First Quantum Minerals (FM-T, FQM-L) has started commercial production at its Kevitsa open-pit, nickel-copper mine in northern Finland. The wholly owned project is the company’s second major foray into nickel, following the 2011 relaunch of the Ravensthorpe nickel-cobalt mine in Australia.
First Quantum, best known over the past decade as a copper producer in Zambia, changed its strategy in the last few years to diversify into other locales and metals, particularly nickel, leading to a string of acquisitions, including Kevitsa in 2008 and Ravensthorpe in 2010, and more recently, the Enterprise nickel project in Zambia, which is part of a US$3.7-billion investment in the country.
Kevitsa hosts proven and probable reserves of 160 million tonnes grading 0.30% nickel, (including 0.27% nickel sulphide) and 0.40% copper, as well as 240 million measured and indicated tonnes grading 0.30% nickel (including 0.28% nickel sulphide) and 0.41% copper.
In the first month of production, extraction costs for nickel and copper were offset by gold, platinum and palladium by-product credits, which lowered nickel costs to US$3.79 per lb., based on a net by-product credit of US$2.50 per lb., and copper costs to US11¢ per lb., based on a net by-product credit of US$1.41 per lb.
In the last nine months, the Kevitsa mine yielded 2,005 tonnes nickel, 4,646 tonnes copper, 3,194 oz. gold, 7,685 oz. platinum and 6,764 oz. palladium, in two concentrates. “The plant is running well and production is ramping up,” the company said on Oct. 31.
On an annual basis, First Quantum expects Kevitsa to produce 11,000 tonnes nickel and 20,000 tonnes copper at a throughput rate of 5.5 million tonnes per year. However, the company is conducting an environmental impact assessment and applying for an environmental permit that would nearly double the annual throughput rate to 10 million tonnes, increasing the annual output of nickel to 15,000 tonnes and copper to 30,000 tonnes. First Quantum expects government authorities to approve the proposal by mid-2013.
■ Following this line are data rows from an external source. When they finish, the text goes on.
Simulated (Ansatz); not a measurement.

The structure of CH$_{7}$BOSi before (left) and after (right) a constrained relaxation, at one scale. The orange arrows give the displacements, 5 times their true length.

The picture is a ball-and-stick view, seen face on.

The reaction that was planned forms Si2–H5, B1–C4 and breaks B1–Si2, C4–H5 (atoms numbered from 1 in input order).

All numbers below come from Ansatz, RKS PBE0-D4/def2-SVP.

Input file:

Kevitsa is 5 km away from a major highway and 6 km away from a hydroelectric dam. The closest large urban centre is 142 km southwest in Rovaniemi, the capital of Finnish Lapland.
The company’s other three operating mines are the Kansanshi copper-gold mine in Zambia (80%-owned), the Guelb Moghrein copper-gold mine in Mauritania (100%) and Ravensthorpe (100%). In 2011, the company’s total output was 265,576 tonnes copper, 175,225 oz. gold and 5,666 tonnes nickel.
First Quantum is expanding its operations in Zambia with the Trident project, located 150 km west of its flagship Kansanshi mine, which includes the Sentinel copper deposit and the Enterprise nickel deposit. It’s also developing the Haquira copper deposit in Peru, which the company acquired in its takeover of Andina Minerals in 2010.
Once these projects begin producing, the company aims to rank as one of the world’s top-10 largest copper producers.
The Geological Survey of Finland discovered Kevitsa in 1987. After three years of exploration by Finnish metals giant Outokumpu in the late 1990s, the deposit was determined economically unviable and the claims lapsed. It was later picked up by Scandinavian Gold, renamed Scandinavian Minerals and was acquired by First Quantum in 2008 for $281 million.